Kudos to devs. Nicely done!
Alternatives written is scripting language like ruby, python, etc. require runtimes and libraries, and it can get quite complicated to deploy them (especially if the env. has lots of different OS versions, etc.), keep track of all dependencies, deal with conflicts with other apps that may require a different version of the runtimes & libraries. As such for operational reasons it's very appealing to have a distributable binary that works without having to worry about what prerequisites are and whether it would impact anything else on the server.
shh can be extended with custom pollers written in Go, but focuses on collecting system-level metrics. log-shuttle is a general-purpose tool for shipping logs over HTTP. l2met receives logs over HTTP and can be extended with custom outlets written in Go, but requires log statements in a specific format ("measure.db.latency=20" or "measure=db.latency val=20").
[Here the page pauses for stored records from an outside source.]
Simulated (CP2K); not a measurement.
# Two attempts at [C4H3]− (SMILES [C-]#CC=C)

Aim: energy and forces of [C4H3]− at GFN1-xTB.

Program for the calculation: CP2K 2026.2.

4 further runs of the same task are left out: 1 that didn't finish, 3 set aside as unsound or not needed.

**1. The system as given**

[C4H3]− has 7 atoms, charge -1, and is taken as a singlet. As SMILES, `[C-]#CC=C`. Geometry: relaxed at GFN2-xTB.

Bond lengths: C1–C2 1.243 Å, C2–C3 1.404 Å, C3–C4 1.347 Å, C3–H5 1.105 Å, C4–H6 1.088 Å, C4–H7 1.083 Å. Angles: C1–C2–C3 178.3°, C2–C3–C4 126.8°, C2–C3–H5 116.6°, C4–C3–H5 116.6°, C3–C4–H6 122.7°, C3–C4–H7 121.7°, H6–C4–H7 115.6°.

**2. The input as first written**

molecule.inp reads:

It's great to see so many new tools in this space. Previously I had a bunch of one-off "carbonize" scripts running out of cron, each collecting a specific kind of metric and sending it to Graphite or statsd. This worked OK but required quite a bit of code to get things done. Heka's plugin system looks like a nice way to structure things.
I'm curious if Mozilla is using these two tools in combination internally, and what that architecture looks like.
But as Hekad has plugins for all of the above (except Go - but I'm sure it's possible): http://heka-docs.readthedocs.org/en/latest/architecture/inde...
Well I guess we'll now be evaluating whether Hekad looks like it might be a more promising fit.
I particularly like the bullet points on aggregation counters, filters and transformations. We'll have to see how they work in practise though. The docs are very pretty, but as is usual with early releases it seems a little difficult to picture the whole and how it will actually work in practise from the soup of detail that Sphinx spits out.
If you're not familiar with collectd's capbilities, you can get a quick overview of the official plugins at http://git.verplant.org/?p=collectd.git;a=blob;hb=master;f=R...
And a whole host of other proprietary transports. So its cool and looks awesome, but what does it give me that the entirety of other monitoring protocols doesn't
There's a bunch of things going on on your boxes (logs, jmx, syslog, etc), and you want to get them out in a useful unified format. You have to do some ugly things (e.g. parse rails logs for latencies), and then emit the data, preferably in some structured format that knows that render=17ms is a duration so that you can graph it.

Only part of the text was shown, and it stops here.